In a new report released today for Sustainable Prosperity (a new research institute), Jack Mintz and Nancy Olewiler pitch a federal carbon tax constructed by broadening the base of the federal excise tax (which currently raises over $5 billion per year based on a tax of 10 cents per litre of gas and 4 cents per liter of diesel) to include other fuels that emit CO2 and other pollutants. The authors more generically call it an “environmental tax” – they make their calculations based on carbon but argue that it could be broadened to include SO2 and NOx. Below is an excerpt from the summary on the proposal (full report here):
The report recommends that the federal government, in co-ordination and consultation with the provinces, replace the federal fuel excise tax with a more broadly based environmental tax designed to reduce emissions of greenhouse gases and air contaminants. Since the federal tax applies narrowly to gasoline and diesel used for vehicles, it can be broadened to cover other fuels. Leaving the existing excise tax rate on gasoline unchanged, this would be equivalent to a tax on the carbon in fuels of approximately $42 per tonne CO2.
… The restructured tax would raise approximately $12 to $15 billion in new tax revenue annually. This substantial increase in revenue could be used to reduce taxes or fund government tax credits related to climate change technologies. The authors support a revenue-neutral tax shift: the incremental tax revenues should be returned to the economy in the form of lower taxes. In other words, there should be no net increase in taxes associated with this proposal.
The report estimates that the additional revenues from this broader environmental tax would allow the federal government to reduce corporate and personal income taxes by 10 percent in the short run and eight percent in the longer-term (given that the tax revenue should diminish with lower fuel consumption over time). This is a substantial tax cut. The form of the tax cut can help mitigate impacts on low-income individuals or businesses and to accelerate the development of clean technologies. For example, the tax rates on the lowest brackets can be cut the most, as was done in British Columbia’s carbon tax.
… An environmentally based fuel tax could also be combined with a cap and trade system for carbon emissions, as is being by pursued by the federal government and some provinces. This would complement and improve on such a system by ensuring that there is a price on carbon across the entire economy (given that cap and trade systems typically cover only carbon emissions from large industries). Moreover, provinces could also pursue this proposal by converting provincial fuel taxes into environmentally based taxes and using the revenues for other provincial tax cuts.

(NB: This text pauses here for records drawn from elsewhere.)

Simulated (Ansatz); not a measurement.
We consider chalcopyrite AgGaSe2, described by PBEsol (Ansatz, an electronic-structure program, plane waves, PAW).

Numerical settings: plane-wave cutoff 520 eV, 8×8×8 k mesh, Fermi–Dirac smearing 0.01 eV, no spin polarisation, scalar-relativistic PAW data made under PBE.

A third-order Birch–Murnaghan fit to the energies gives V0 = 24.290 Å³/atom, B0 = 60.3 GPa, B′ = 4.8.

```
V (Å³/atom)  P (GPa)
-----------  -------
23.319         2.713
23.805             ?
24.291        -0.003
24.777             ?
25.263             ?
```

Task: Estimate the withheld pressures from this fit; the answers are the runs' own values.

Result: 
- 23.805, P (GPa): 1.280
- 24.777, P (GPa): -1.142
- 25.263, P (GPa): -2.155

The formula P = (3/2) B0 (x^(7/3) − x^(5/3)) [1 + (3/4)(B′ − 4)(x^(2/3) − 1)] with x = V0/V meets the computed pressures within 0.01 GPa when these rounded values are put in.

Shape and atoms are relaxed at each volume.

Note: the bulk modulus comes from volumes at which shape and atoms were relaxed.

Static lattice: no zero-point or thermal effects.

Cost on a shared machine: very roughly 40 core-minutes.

Reforming the fuel tax would be a first step towards more comprehensive tax reform that would broaden tax bases while shifting away from income and other taxes that discourage savings, investment, employment and innovation—towards more consumption and user-pay taxes, such as environmental taxes. This restructuring of the tax system would promote sustainable economic growth and incomes, and protect our natural environment today and for generations to come. In short, it would be good for the environment and the economy.
I would take some issue with the language in the last paragraph. I’m pretty skeptical about whether those tax cuts woud actually enhance one or all of savings, investment, employment and innovation. These are the standard claims of environmental tax-shifting and I think the evidence is pretty thin. And the comparator of what economic benefits could result from public investment is dismissed before we get there – arguably a program of public transit infrastructure, industrial policies, targetted subsidies for home retrofits, etc. could be a more productive use of funds. In support of such a program, I will recite a great Statscan study from a few years ago that found 17 cents per year benefit to business for every dollar of public infrastructure investment.
My quibble is allayed somewhat by the actual proposals for tax cuts in the report. One element I dislike is a push for yet more corporate tax cuts. There are already multi-year tax cuts in place, and they will not likely produce much in the way of new investment given the way corporations are already socking away their record-high profits (as a share of GDP). It is assumed that corporate tax rates are a disincentive to new investment and employment, so it is hard to take the conclusion that cutting them must remove that disincentive.
That said, the other measures are not so bad. One is to accelerate capital cost allowances, which is a measure that would be better at achieving the boost to investment but at much, much lower revenue cost to the treasury. Ditto for another proposal to implement tax credits for environmental technologies. On ther personal tax cut side, Mintz and Olewiler want to reduce the high marginal rates faced by low income people transitioning from income support to employment. This is a legitimate concern and addressing it could at the same time heed off the regressive impact of the broader based carbon tax. I’m glad to see that Mintz and Olewiler did not call for upper-income tax cuts.
They also make an important public finance point that tends to get lost in the generic “tax shifting” argument that calls for “taxing the bads not the goods”:
A significant concern that we have with the environmental tax option is that the revenues should decline over time as emissions decline. If this is the case, governments cannot become too reliant on the revenues.
- Absolving our Carbon Sins: the Case of the Pacific Carbon Trust (April 2nd, 2013)
- Carbon bubbles and fossil fuel divestment (March 26th, 2013)
- GHG Cap & Trade (January 21st, 2013)
- What’s next for BC’s carbon tax? (January 14th, 2013)
- Marc’s Letter from 2040 (December 14th, 2012)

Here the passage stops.